As a general rule, I try to be as nice to the people behind the proverbial counter as possible. I took my fair share of abuse in my short time as a customer service rep for what was at the time the nation's largest credit card company. So the last thing I ever want to do is put that crap on anyone who's just trying to earn a buck, but there is an exception to every rule.
Yesterday I ran out to lay in some last second supplies for the big game. My first stop was Turkey Hill which is a Central PA convenience store. I picked up some snacks and a six pack of Mt. Dew 20 Oz bottles and laid them on the counter. The girl behind the counter told me that the six pack was 4.11 but they had a two for $6 deal on them, so I grabbed another one. That was where my "world class customer service" ended for the day.
From there I went to a Quick 6 beer distributor to get some Yuengling for Inky. I pulled a cold sixer from the case and slid it on the counter where the girl rung it up at $6.35. I handed her my Visa Check card, at which point she informed me that there was a minimum of $8.50 to use plastic. She followed that with all the things I could get for a buck each to put me over the limit, saying "Most people get a bag of pretzels or something to put them over" going on to basically admit that the minimum had been set just above the highest priced six pack on purpose to get people to buy more.
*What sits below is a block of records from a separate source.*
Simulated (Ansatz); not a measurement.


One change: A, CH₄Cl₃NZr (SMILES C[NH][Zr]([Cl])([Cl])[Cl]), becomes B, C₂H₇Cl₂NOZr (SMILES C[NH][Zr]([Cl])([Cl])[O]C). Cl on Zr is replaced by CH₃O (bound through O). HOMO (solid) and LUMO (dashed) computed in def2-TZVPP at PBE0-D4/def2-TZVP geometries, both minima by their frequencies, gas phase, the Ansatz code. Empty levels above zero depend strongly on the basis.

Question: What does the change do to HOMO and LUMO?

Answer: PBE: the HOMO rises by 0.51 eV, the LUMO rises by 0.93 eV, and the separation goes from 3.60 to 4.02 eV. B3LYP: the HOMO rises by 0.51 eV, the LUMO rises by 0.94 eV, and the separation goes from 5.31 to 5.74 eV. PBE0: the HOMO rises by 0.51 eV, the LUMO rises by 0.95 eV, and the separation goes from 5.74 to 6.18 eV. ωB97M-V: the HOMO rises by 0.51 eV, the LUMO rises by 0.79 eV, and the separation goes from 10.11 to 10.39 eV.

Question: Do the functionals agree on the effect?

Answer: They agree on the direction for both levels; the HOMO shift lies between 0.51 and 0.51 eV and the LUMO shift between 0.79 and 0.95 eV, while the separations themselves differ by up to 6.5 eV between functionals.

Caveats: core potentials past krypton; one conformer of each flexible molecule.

At this point I had a few options. I could: A) Buy a bag of pretzels and some candy cigarettes and charge $8.75 and go on my merry way. B) Leave and get my beer at a store that doesn't try to make you buy things you don't want/need, or C) Inform the counter girl that minimum charge amounts are against the Visa merchant agreement and have a protracted discussion with her and her manager. I chose C.
After I told her that, having worked for a credit card company, I knew that minimums were against the rules and subject to a $10,000 fine she pretty much told me that she didn't care. She reminded me that it wasn't her policy, but one set by the owner of the store, who I got to meet after a few more moments of back and forth. He started his portion of this exchange by saying that it was only a few bucks and I should just buy something else. By the end, he was offering to give me the beer for free after I pointed out that he had admitted to knowingly breaking the rules.
He told me that he hadn't posted a sign saying that there was a minimum because, as he understood it, that was what got most people fined. I responded with something like "so you think that the sign is the problem, not the policy" which he apparently did. Shortly thereafter, he offered to ring me up for the six pack, and I told him that it was a moot point, and that I'd still be reporting him, at which point he told me to just take the beer.
What happened next might surprise you. I didn't take the beer, and I drove to the other side of town where I spent $9 on a 12 pack, because they were out of cold 6 packs. It was a clear cut case of principal winning out over inconvenience and added cost. Frankly, I'd make that decision every time, because we as a country too often take the easy way, when the hard way would make us a better society. I'd like to think that I did my part in changing that yesterday.